Trump tariffs take spotlight as Nvidia neither hot nor cold

Trump tariffs take spotlight as Nvidia neither hot nor cold

Investors will look to GDP data due today for further signs of a slowdown, while the Federal Reserve's preferred inflation gauge, the PCE deflator, is due tomorrow.

Nvidia
In Asia, Nvidia’s influence was barely felt anywhere in the region, with tech shares and the stock indexes they are part of – lacking uniform direction. (EPA Images pic)
LONDON:
It could be taken as a testament to the market’s laser focus on the health of the US economy – and the threat from Donald Trump’s trade wars – that even the financial report card from AI poster child and market bellwether Nvidia came and went with barely a ripple.

Part of the reason, of course, is Nvidia’s disclosures were overall neither hot nor cold: forecasts were strong but not sensational; gross margins declined, but with the promise of rising by mid-year.

The most important takeaway was demand for the high-power, high-priced computing that Nvidia is known for is alive and well, despite what had initially appeared as a threat to the Western business model from China’s ostensibly lower-cost AI competitor, DeepSeek.

In Asia, Nvidia’s influence was barely felt anywhere in the region, with tech shares – and the stock indexes they are part of – lacking uniform direction.

Instead, the main focus was elsewhere. Bond yields and the dollar had more of a story to tell, lifting off recent lows as traders assessed the latest, contradictory, rumblings on tariffs from Washington, and what it all might mean for the economy and the path for Fed policy.

Trump appeared to give Canada and Mexico another one-month stay of execution over 25% tariffs, shifting the deadline to April 2 – only for a White House official to try and roll that back to the earlier date of March 4.

What was clear though is that Europe is in Potus’s crosshairs, as Trump floated a “reciprocal” levy of 25% “on cars, and all of the things” that will soon be revealed.

Trump’s trade war, while certainly more damaging to its targets, will also inflict pain on the US.

The US economy is not looking nearly as robust as it did just weeks earlier, following a run of soft data, compounded by treasury secretary Scott Bessent’s comments this week that things are “brittle beneath” the surface.

Traders have moved from pricing just one quarter-point Federal Reserve (Fed) cut this year to two, with the first by July and the second as early as October, according to LSEG data.
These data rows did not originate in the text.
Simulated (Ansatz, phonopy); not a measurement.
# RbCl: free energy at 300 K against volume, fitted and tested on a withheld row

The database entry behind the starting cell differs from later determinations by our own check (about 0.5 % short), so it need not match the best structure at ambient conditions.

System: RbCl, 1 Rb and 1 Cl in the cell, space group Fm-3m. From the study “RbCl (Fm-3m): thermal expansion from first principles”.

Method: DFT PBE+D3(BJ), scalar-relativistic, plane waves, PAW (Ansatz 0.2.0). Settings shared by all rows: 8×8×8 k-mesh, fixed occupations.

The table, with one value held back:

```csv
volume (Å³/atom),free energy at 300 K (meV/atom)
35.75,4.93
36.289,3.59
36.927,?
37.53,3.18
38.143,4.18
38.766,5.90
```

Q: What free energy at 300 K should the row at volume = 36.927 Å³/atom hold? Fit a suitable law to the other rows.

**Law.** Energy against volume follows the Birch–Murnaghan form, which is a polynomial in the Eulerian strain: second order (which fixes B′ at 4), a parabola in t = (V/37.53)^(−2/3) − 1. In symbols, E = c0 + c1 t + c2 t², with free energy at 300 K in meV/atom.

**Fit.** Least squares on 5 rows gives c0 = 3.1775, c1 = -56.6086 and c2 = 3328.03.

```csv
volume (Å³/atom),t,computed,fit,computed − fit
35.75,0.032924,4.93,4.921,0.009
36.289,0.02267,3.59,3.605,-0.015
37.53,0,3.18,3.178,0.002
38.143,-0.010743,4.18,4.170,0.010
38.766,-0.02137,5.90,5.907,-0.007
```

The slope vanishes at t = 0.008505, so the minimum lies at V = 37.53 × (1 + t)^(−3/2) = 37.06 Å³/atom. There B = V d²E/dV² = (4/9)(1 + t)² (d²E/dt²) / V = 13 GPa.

Investors will look to GDP data due today for further signs of a slowdown, while the Fed’s preferred inflation gauge, the PCE deflator, is due tomorrow.

Europe has quite a lot of data to digest today, including jobs figures from Germany, producer prices from France, and consumer inflation in Spain.

Outside the bloc, Switzerland reports GDP.

The European Central Bank will kick off the next round of central bank meetings in a week from now, with markets currently priced for a quarter-point cut then, and another two by September.

However, discussions within the central bank centre on how much further rates really need to fall considering inflation is still a bit too high and the economy is struggling.